All rise, because the court is now in session. Seriously, reading Henry VI, Part 2 is like reading one big courtroom drama: characters get tried and judged left and right, and everyone is concerned (or pretends to be concerned) with justice.
There are real courtroom scenes, like the ones involving Eleanor and the witches or Peter and Horner, and there are also figurative courtroom scenes with characters dishing out their own forms of justice. There may even be a little bit of divine retribution going on here behind the scenes, in the sense that every character who has ever sinned or committed a crime gets what's coming to him or her.
Since we're dealing with characters who don't hesitate to stab their friends and families in the backs, literally and figuratively, a whole lot of justice—and injustice—is dished out in this play. Is justice ever really served? Who decides what justice, how, and who gets to judge here?
Questions About Justice and Judgment
- Is anyone's death truly just? Is it just when Beaufort dies (without making a religious sign) after he helps kill Gloucester? Is it just when Gloucester is murdered?
- Does anyone who deserves to be punished escape justice in this play? Why do some characters seem to be on the receiving end of divine justice, while others do not?

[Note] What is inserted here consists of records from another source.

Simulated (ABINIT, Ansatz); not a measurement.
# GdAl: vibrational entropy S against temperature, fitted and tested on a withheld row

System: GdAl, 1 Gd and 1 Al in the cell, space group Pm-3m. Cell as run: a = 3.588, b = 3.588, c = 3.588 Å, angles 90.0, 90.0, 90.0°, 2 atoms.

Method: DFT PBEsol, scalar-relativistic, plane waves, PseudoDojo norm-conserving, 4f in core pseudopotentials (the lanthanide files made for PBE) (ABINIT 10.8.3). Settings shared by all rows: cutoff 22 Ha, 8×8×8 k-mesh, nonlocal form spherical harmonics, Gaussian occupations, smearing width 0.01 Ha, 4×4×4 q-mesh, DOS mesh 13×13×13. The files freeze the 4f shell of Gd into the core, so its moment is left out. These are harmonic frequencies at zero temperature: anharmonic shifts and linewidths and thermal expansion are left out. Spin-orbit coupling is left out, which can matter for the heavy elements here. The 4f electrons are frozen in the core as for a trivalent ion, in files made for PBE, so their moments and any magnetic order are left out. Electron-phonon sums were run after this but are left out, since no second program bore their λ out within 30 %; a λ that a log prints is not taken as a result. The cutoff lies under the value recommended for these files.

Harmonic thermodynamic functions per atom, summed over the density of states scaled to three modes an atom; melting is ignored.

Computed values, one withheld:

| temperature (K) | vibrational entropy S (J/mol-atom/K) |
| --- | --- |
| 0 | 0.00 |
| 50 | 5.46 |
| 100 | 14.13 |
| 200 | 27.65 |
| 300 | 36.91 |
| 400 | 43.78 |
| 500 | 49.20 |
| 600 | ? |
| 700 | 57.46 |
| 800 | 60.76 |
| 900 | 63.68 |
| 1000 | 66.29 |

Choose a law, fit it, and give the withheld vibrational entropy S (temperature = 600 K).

- Is there any difference between justice and revenge in Henry VI, Part 2? Are characters just using the idea of justice to further their own agendas?
- Why are we given scenes of formal justice in court? How do these scenes comment on the larger plot of the play?
Chew on This
Margaret is the only character who is not judged for her actions. She is not held accountable for her hand in murdering Gloucester.
Justice isn't really served in this play. Eleanor is punished, and Beaufort dies, but on the whole, people do not answer for their wrongdoings.